Drag Show Stuns and Amazes
On Friday, April 26, students were nearly falling out of their seats in the RISD Auditorium to get the best views of the jaw-dropping theatrics at the legendary Brown/RISD Drag Show.
On Friday, April 26, students were nearly falling out of their seats in the RISD Auditorium to get the best views of the jaw-dropping theatrics at the legendary Brown/RISD Drag Show. High-energy techno music reverberated throughout the venue as cross-dressing kings and queens sauntered on stage to strut, stomp – and even do full-fledged splits – in hopes of winning over the adoring audience and acing the annual pageant.
“The drag show is really popular because it’s a much-deserved break from studio – even if only for a few hours,” says Ali Blake 14 TX, co-chair of RISD’s Queer Student Alliance and one of the organizers. “But people also look forward to the show every year because it’s a huge celebration. Students from RISD and Brown come together to enjoy a night of fun and fabulous.”
To get into character, some performers wore bejeweled stilettos; others donned pleather corsets and riding gear. One especially talented dancer wearing tie-dyed pants, towering wedges and a white face net appeared to be a cross between Bjork and a beekeeper, busy popping and locking.
“Every year students invest a lot of time in developing the look associated with their alter ego,” explains The Artist Formerly Known as Odyoncé, a RISD alum who won the pageant last year. “There’s stiff competition.”
But appearance is only part of what it takes to win. Each year the lovely participants are graded on a variety of factors including choreography, stage presence, props and “ability to werq.”
“The show is really different than anything else you might see at a bar on Saturday night,” notes William McLeod, one of the judges. “It's not just about falsetto singing or how you look. Great acts tell a story through live entertainment.”
Judges were especially blown away by a Brown student with a knack for high-kicks: B’Diva, who ultimately won the competition by showcasing a wide array of athletic dance moves choreographed to Dreamgirls by Beyoncé Knowles. “A queen is up in here!” shouted one of the show’s judges, Brandon Marshall, who teaches epidemiology at Brown. “You've shown that a true diva is more than the face and the make-up. It's about the performance.”

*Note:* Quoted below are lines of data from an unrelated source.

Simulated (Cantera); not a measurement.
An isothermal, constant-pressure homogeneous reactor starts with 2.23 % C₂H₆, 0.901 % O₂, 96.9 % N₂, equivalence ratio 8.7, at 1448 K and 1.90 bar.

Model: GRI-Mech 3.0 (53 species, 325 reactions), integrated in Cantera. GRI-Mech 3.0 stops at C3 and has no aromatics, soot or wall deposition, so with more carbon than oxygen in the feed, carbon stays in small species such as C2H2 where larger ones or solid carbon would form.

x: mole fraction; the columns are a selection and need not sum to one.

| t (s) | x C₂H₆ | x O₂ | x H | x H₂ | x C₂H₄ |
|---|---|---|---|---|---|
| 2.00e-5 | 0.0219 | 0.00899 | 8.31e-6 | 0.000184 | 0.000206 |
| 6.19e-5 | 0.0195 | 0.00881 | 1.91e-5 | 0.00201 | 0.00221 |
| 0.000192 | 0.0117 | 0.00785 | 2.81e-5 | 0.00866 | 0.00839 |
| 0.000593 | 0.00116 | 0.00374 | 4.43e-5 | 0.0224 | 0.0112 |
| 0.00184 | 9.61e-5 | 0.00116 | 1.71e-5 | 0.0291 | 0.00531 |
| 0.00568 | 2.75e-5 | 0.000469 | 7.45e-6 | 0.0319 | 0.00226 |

The audience was also wowed by the dance routine of a platinum blond who resembled one of Broadway’s most beloved drag queens: Hedwig of Hedwig and the Angry Inch. Wearing a red dress, the entertainer leveled the audience while lip-syncing to pop songs by Britney Spears and Taylor Swift. “You made good use of the space and your dance moves are perfection,” McLeod told the performer.
In addition to providing a rollicking good time for the audience, the event supports a good cause. According to Blake, close to $1,200 in donations collected at the door was given to Youth Pride Inc., a nonprofit that supports the social, emotional and educational needs of lesbian, gay, bisexual, transgender, queer and questioning (LGBTQQ) youth.
“Many of us who are members of the Queer Student Alliance experienced high school as LGBTQ students and allies, and relied on groups that provided the support of our identities in ways similar to Youth Pride, Inc.,” explains Blake. “We wish to show our solidarity with LGBTQ high school youth by providing support for their critical programming. And we got to do that through the art of drag.”